Skip to main content

Sequence Extraction

segul can extract sequences in a collection of alignments based on the sequence ID. You can input the sequence ID in three ways:

  1. Using the standard input (stdin) via terminal
  2. By inputting a list of IDs in a text file
  3. Using regular expression

By default, segul will write the results in a nexus format and use the name from the original input. More details below.

Extracting sequences using stdin

This method is useful if you only need to extract a few sequences across all your alignments. To input the list of ID, use --id option. It allow as many sequence ID as you can type in your terminal. For a long list, however, we recommend to input the ID in a text file.

segul sequence extract <input-option> [alignment-dir] --input-format [seq-format] --id [list-of-sequence-id]

For example, using the command below, we will extract seq_1, seq_2, and seq_3 from our alignments stored in alignments/ directory:

segul --dir alignments/ --input-format nexus --id seq_1 seq_2 seq_3

Extracting sequences using an input file

With a long list of IDs, it will be more convenient to input the list of the IDs instead. segul --file option is available for this task. You only need to list all the IDs in a text file with each ID in a new line as below:

seq_1
seq_2
seq_3
seq_4
seq_5

The command will be:

segul sequence extract --dir alignments/ --input-format nexus --file id.txt

For lots of ID, you can generate all the ID first using segul sequence ID extraction. Open the text file using your text editor and remove the sequence IDs that you don't need. Use this file as an input for segul sequence extract.

NOTES: segul can parse input file written both on Unix-like OS (Linux, WSL, and MacOS) and Windows with carriage return.

Extracting sequences using regular expression

This is the most flexible option to extract sequence from a collection of alignments. segul use the Rust regex library to parse regular expression syntax. The syntax is similar to Perl-style regex syntax (details here). You can use this website to test your syntax.

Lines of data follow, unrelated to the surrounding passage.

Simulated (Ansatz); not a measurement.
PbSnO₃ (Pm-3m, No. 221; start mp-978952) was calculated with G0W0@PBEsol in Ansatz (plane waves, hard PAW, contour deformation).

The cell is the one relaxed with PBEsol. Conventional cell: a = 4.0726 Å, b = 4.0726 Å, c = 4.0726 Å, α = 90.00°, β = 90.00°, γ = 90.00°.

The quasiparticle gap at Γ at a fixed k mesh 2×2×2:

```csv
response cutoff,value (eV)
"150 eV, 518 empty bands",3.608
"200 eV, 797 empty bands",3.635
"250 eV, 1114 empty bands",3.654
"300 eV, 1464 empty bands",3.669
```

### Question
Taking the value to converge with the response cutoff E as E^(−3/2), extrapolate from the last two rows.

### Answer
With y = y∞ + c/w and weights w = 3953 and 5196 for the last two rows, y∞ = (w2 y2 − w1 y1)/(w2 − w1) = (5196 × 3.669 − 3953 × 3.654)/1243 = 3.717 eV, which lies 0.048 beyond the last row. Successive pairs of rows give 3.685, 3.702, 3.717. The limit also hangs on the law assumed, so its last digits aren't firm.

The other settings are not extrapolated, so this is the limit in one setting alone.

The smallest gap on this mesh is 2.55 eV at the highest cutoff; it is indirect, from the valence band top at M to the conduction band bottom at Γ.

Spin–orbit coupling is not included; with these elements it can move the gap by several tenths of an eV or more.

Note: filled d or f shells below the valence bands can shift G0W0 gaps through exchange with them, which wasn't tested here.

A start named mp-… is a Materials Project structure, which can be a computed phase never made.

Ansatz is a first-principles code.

To use regular expression, use the option --re= and put the syntax in either a single or double quotation. For example, our sequence id is named this way genus_species_voucherNo. We want to extract the sequences from the same genus: Mus. We could write a regular expression that search for sequence ID that starts with Mus as below:

segul sequence extract --dir alignments/ --input-format nexus --re="^Mus"

We could also search it with case insensitive match:

segul sequence extract --dir alignments/ --input-format nexus --re="^(?i)mus"

All the matched sequences found in each alignment will be written to the output files. The name of the alignment will be maintain as the original.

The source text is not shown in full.